Disclosure of the buyout emerged in official Broward County records because of stipulations in lease agreements the Fort Lauderdale-based developer-operator of airport facilities maintains on about 45 acres of property at the airport.

Specifics on the buyout are unavailable because the official county record does not disclose detailed accounts about the buyout or the formation of Sheltair Aviation Center, the successor company. Officials at the successor company did not respond to a request from GlobeSt.com for comment.

State corporate records, however, identified officers and directors in the original company as Gerald M. Holland, president; Richard A. Hahner, vice president; Peter Casoria Jr., secretary; and John Schmatz, vice president and treasurer. The successor company simply lists Holland as the managing member.

Since signing its first lease in 1974 at the Fort Lauderdale airport, Sheltair Aviation and its affiliated companies have become what may be the largest private developer and general contractor of aviation properties and facilities in Florida.

"Over the past 15 years, Holland-Sheltair Aviation Group has constructed more than 1,500,000 sf of aviation facilities at multiple airport locations in southern and central Florida," Kissimmee, FL, city officials advised in a press release issued last March following a contract agreement with an affiliate of the Fort Lauderdale company. The city contracted with the Sheltair affiliate to build hanger facilities on five acres at Kissimmee Airport.

Besides Kissimmee, Sheltair maintains lease agreements on property at Florida international and commercial airports in Orlando, St. Petersburg-Clearwater, Daytona Beach, Melbourne and elsewhere.

In its request to assign the Fort Lauderdale leases to the successor company, Sheltair officials agreed to invest about $2.55 million in improvements to the fixed-based fuel and maintenance facilities the company operates on 14.8 acres on the west side of the international airport and on 10 acres at the north side.

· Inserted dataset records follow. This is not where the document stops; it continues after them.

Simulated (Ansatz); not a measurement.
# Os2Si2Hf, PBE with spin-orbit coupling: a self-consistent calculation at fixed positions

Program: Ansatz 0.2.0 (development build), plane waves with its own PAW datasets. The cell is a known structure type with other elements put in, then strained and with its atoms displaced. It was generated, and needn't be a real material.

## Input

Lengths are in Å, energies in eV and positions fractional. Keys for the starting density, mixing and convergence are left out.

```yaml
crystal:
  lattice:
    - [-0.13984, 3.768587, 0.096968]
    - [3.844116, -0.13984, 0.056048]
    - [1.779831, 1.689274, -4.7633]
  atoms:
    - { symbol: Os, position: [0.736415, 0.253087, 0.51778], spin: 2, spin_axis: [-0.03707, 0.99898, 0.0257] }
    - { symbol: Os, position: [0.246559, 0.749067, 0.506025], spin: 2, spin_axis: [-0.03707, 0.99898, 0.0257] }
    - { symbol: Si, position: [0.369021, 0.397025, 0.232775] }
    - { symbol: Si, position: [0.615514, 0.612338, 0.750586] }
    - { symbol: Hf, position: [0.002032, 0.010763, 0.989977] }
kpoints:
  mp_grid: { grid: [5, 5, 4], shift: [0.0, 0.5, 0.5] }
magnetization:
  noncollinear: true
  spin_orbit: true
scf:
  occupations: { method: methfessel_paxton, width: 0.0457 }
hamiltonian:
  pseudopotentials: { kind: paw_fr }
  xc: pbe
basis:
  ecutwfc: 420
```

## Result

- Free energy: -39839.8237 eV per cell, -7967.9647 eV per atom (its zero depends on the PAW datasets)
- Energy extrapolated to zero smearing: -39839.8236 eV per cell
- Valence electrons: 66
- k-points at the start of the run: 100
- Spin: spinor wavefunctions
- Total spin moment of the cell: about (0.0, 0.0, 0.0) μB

Besides those two leases, airport spokesman Jim Reynolds tells GlobeSt.com the company also leases five acres at the airport as a US Customs cargo facility; a one-acre fuel farm operated by the subsidiary Gulfstream Petroleum Corp.; and a 14.1-acre parking lot site, where the company is considering the development of additional facilities.

In exchange for developing those facilities, Reynolds says, the county has granted Sheltair favorable annual asking rents on those leases. Once constructed, however, all leasehold improvements become the property of the airport.

On the 14.8-acre site, the company pays about $173,000 a year; $11,000 a year on the five-acre site; $21,400 on the 14.1-acre parking lot, though the county uses part of the property; $13,000 a year on the one-acre site; and $374,750 a year on the 10-acre site.